Yellen & Low Rates—Both Back In Fashion

Facts are stubborn, but statistics are more pliable.”—Mark Twain

As anyone who has visited a national landmark knows, the view from outside the structure is almost always considerably different—and often less complex—than the one found inside.

So it is not entirely surprising that President Trump’s “view” from the Oval Office of the Federal Reserve—including that of its chairwoman, and the level of interest rates that she and her colleagues decide upon—is now considerably different than the view he espoused for months during the 2016 election campaign.

A standard part of Candidate Trump’s campaign stump speech included his plans, if elected, to replace Federal Reserve Chairwoman Janet Yellen, often accusing her during campaign speeches of artificially keeping interest rates low for political reasons.

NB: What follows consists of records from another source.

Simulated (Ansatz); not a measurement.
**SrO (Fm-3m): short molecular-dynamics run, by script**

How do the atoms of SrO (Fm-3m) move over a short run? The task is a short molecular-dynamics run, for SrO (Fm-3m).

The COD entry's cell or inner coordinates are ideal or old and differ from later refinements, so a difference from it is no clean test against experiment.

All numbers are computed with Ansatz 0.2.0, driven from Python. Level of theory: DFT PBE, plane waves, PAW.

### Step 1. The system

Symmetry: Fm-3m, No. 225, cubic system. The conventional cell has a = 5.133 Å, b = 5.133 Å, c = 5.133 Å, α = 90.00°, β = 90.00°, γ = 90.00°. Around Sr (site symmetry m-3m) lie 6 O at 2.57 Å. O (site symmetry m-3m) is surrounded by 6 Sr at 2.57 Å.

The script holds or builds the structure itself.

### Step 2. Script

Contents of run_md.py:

However, that was ‘then’, and this is now.

Since arriving in the Oval Office, President Trump has had to revisit numerous campaign positions and has, in several cases, had to revise or at least revisit previously enunciated policy positions. Both the Fed Chair, and her body’s low interest rate policy, appear to be among those Trump campaign positions subject to revision.

In a recent interview with the Wall Street Journal, the president who had previously been critical of ‘artificially low’ interest rates, stated that “to be honest, I do like a low-interest rate policy”; in addition, his view of the Fed’s chairperson has also apparently evolved. Speaking about Janet Yellen, Trump said “I like her and I respect her”, adding that he had not yet decided whether she should be re-nominated to her position when her current term expires next year.

Still, it’s also worth noting that even as a candidate, Trump had also previously taken note of the numerous economic benefits derived from low interest rates, and the positive ripple effect that they have throughout the US economy.

Since Trump’s election to the presidency, the Fed has raised interest rates twice—once in December, and then a second time in March. Indications have been that there would be additional interest rate hikes forthcoming throughout the year.

However, there are numerous factors that will likely come into play as the Fed reviews its options, and considers the pros and cons of moving forward with additional hikes to US interest rates.

A surprisingly disappointing report on economic growth during the first quarter of this year may well impact the Fed’s opinion on the benefits—or necessity—of additional hikes to US interest rates. The US economy grew at its slowest pace in three years during the first quarter, a dismal 0.7 percent growth, despite an increase in investment that was led by the housing and oil sectors.

Equally troubling for economic observers was the fact that consumer spending—the largest part of the US economy—rose by only 0.3 percent in the first quarter; that marked the worst performance since 2009, during the height of the Great Recession.

While economists always are quick to point out that no one should read too much into a single Quarter’s economic performance, several economic experts also added that weak first quarter growth was to be expected and not, necessarily, a sign of economic stagnation.

The general economic consensus is that it is highly unlikely that poor a performance by the US economy in the first quarter alone will dissuade the Fed from moving forward with its plans to increase interest rates during the second half of this year.

As for Ms. Yellen’s future at the helm of the Federal Reserve, her job also appears to be ‘safe’ in the president’s eyes—at least for now.